Using The New WKO4 Elevation Corrected Power Chart
In the new WKO4 software, one of the many new features is the ability to create your own custom charts and graphs. You can make these as simple or as complicated as you like, and this can allow you to experiment with new ideas and see if there is a correlation or trend you can learn from. The other great thing about WKO4 is that you don’t have to do a single custom chart or know calculus. There are many charts to pick from inside the Chart Picker and also on the Chart Exchange online and you get to benefit from the brain power of super scientists and mathematicians, like Dr. Andrew R. Coggan.
Dr. Coggan has been working hard on his newest creation, the Elevation Correction Chart. For years, we have known that the power you can generate at “elevation” versus sea level is a lot less. How much less depends on your elevation, your unique physiology and a host of other factors. Well, Dr. Coggan has done it. He has created a chart that takes into account these factors and using the computing power of the WKO4 software, anyone can see what their power would be had they been at sea level instead of 11,000 ft.

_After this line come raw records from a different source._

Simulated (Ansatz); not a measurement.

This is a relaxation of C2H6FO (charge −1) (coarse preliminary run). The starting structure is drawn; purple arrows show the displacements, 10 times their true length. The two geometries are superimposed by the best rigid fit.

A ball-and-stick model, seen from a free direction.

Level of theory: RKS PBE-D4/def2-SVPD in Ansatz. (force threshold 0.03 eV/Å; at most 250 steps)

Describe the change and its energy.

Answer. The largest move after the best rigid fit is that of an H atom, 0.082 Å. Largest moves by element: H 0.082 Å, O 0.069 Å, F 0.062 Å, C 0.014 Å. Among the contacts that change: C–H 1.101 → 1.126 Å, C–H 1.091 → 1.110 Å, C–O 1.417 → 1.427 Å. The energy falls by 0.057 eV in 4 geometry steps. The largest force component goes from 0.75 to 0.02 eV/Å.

At the recent USA Pro Challenge in Colorado, all of the riders were impacted by the elevation in one way or another. Australian based Team Drapac rider Lachlan Norris proved to be one of the top riders, placing 6th overall. The team did what they could to prepare for the USA Pro Challenge before the race, but every rider is different and altitude can be very difficult to deal with. Now, after the race, Norris and the team have shared his data with us to show what his power would have been had he been racing at sea level.
Norris’ Elevation Corrected Power
Norris had many good rides during the week and came to the USA Pro Challenge on the heels of a stellar win on the final stage of the Tour of Utah. In Figure 1, Norris’ Average Power for Stage 2 was 187 watts and his sea level corrected average was 205 watts. Stage 2 had a combined climbing of 9,697 ft. The stage started from 6,800 ft., climbed to 9,000 ft. twice, and then finished at 10,000 ft. at Arapahoe Basin. The most dramatic difference between the two came in the first hour of the race as Lachlan climbed from 7,000 ft. to 9,500 ft. His Average Power for this section was 297 watts, but the sea level equivalent power was 342 watts.
In Stage 4, from Aspen to Breckenridge, there was a tremendous difference in the sea level equivalent power and the actual power. In the first climb of the day over Independence Pass, topping out at 12,000 ft., Norris’ actual power average for the climb was 298 watts, but his Sea Level Corrected (SLC) was 328 watts. Notice in Figure 2, that the higher and higher he climbs, the more there is a discrepancy between his actual power and SLC. Near the top of Independence Pass, his actual power is nearly 60 watts lower than SLC.
In Stage 6, the peloton rode at some of the lowest elevations of the USA Pro Challenge and as a result, Norris’ power was very similar to what it would have been at sea level. For the entire stage, his actual power was 208 watts and his SLC was 218 watts, so a mere 10 watts different. Now, remember this might be the case for you, and everyone reacts differently to riding at elevation, but for Norris, 10 watts isn’t much. Clearly, he rides very well at elevation!
Sea Level Correction is a great new chart inside WKO4 and you’ll soon see it in the Chart Exchange so that you too can use it to analyze your data while at elevation. Of course, knowing your SLC power leads to being able to have a SLC TSS as well! So, look for that to follow in the footsteps of this great new chart.